No good deed goes unpunished often holds true when it comes to holiday gift-giving at work. Instead of stressing about the cost, etiquette or unspoken rules around gifting this season, follow these simple steps to avoid the most common mistakes.


Give gifts to the boss, someone else’s boss, the boss’ boss or anyone, in general in a higher position. When employees give gifts to other employees in roles above theirs, it creates the impression they are trying to gain favor, special attention or just plain kiss-up.

On the flip side, bosses who accept or expect to get gifts can give the impression to subordinates that they will provide something in return.

Do not try to win the best gift-giver competition. This is not high school and your picture will not be placed on a wall with the note: most likely to give the best gift. Let it go.

Trying to give the most unique, special or expensive gift creates an unnecessary vibe of competition. Oddly, co-workers often become annoyed when presented with gifts that far exceed their own in creativity or expense.

Many workplaces have written but unread policies in the handbook about gift-giving. Knowing those rules is especially important to managers, to whom employees may look for guidance on gift-giving. If they exist, do not disobey the policies already be in place.

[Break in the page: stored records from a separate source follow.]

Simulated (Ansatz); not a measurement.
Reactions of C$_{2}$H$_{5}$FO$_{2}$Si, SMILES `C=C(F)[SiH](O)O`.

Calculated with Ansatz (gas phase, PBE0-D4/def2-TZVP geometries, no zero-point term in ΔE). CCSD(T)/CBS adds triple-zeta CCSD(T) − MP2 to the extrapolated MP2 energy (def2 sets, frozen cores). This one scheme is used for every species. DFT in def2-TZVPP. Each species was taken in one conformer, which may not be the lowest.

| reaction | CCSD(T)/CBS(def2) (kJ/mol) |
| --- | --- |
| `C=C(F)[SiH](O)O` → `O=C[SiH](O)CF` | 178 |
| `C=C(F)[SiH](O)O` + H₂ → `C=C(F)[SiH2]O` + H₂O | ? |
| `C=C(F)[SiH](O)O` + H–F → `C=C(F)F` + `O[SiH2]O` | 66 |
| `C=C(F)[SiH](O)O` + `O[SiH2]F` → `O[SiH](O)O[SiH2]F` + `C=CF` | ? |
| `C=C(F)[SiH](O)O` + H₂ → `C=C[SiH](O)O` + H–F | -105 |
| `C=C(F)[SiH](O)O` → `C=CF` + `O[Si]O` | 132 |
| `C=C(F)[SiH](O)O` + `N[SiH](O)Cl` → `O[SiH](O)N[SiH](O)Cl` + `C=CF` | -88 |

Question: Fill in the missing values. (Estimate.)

Even when channeling The Grinch, do not try to skip out, avoid or accidentally forget the gift exchange. Whether you were a part of it or not, the office came up with a relatively neutral, politically correct way to celebrate the holidays: play along. Avoiding the white elephant exchange is not worth it.

Finally, don’t give gifts to close colleagues in front of others to which you are not giving anything. Take it outside the office.


Follow the lead and the rules. If you are a leader and gift-giving is allowed in the office, then check in with colleagues on whether and what they generally give. If it is not consistent, check with HR. They key is to follow the practices already in place (assuming they work).

For leaders: be consistent and fair with team members. Give the same gift to everyone on the team or gifts of the same value. If exchanging gifts with co-workers, stick to an established value. If there is not one, or if gift-giving can be uneven, it is OK to talk to colleagues about what works and what does not.

Thoughtfulness beats cost every time. Instead of spending a lot of money, show you have listened to the person throughout the many hours you have worked together. Smaller, thoughtful gifts with a note of gratitude specifically reflecting on something they did or said during the year can go a long way.

The bottom line is: remember it is the holidays and try to find a way to keep the celebratory spirit. If gift-giving is causing stress, financial hardship or negative perceptions, then talk to HR (or whomever has the power to change or create a policy) and get something in the works for the following year.

If you are in charge, then take charge and set some parameters around the office that reflect the culture and the needs of the staff.